Book Review: Banana Blitz

Book Review: Banana Blitz

Author: Florence Parry Heide

Date: 1983

Publisher: Holiday House

ISBN: 0-8234-0480-3

Length: 119 pages

Quote: “‘And it’s so nice that your friend from the apartment building will be your roommate,’ said Mom.”

Although Banana Blitz was published in 1983, its protagonist Jonah Krock is a boy of the twenty-first century. He doesn’t play sports. He doesn’t want friends. All he needs for happiness are a TV, some junkfood, and his parents off his case. His parents want him to get some exercise and have a friend.

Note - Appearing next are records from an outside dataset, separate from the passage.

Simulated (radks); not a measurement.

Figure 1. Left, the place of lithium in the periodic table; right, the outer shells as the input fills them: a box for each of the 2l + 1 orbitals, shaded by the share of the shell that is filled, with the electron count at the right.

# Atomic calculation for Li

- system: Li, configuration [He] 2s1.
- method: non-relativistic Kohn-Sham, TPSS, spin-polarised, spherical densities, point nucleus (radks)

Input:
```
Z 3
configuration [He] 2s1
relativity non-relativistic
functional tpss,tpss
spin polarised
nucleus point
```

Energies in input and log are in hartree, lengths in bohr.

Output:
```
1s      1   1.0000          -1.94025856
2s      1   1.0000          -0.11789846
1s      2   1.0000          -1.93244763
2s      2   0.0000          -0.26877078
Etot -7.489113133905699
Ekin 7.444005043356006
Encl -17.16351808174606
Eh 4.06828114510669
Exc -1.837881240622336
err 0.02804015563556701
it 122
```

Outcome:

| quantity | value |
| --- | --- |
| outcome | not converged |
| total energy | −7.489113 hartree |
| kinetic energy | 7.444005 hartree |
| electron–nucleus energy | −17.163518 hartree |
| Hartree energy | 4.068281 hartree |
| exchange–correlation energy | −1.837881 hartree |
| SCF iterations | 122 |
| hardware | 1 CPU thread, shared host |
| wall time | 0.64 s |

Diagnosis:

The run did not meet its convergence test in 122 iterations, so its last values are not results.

Last summer, in the first volume, Banana Twist, Jonah met a guy close to his age whom he could visit without actually walking around the block—nerdy Goober Grube, whom he doesn’t like. While trying to get into Fairlee, the boarding school whose admissions official told him the dorm rooms were equipped with TV sets and refrigerators, Jonah quoted some of Goober’s remarks for the admissions questionnaire. Now he’s been admitted to Fairlee...and assigned Goober as a roommate. Goober doesn’t like television, and although he was looking forward to the refrigerator too, he wants to fill it with fish and yeast.

Jonah persuades Goober to watch a TV show and count the number of times the word “banana” is used in each commercial in order to win a contest. However, as in Banana Twist, the comedy has less to do with bananas than with communication. Jonah and Goober miscommunicate with almost everybody, almost all the time. The result is naturally a mess of misunderstandings (and banana jokes).

Banana Blitz is easy to read, with large clear type and short simple words. It can be enjoyed by determined second grade readers, but adults are likely to chortle over it as much as kids do.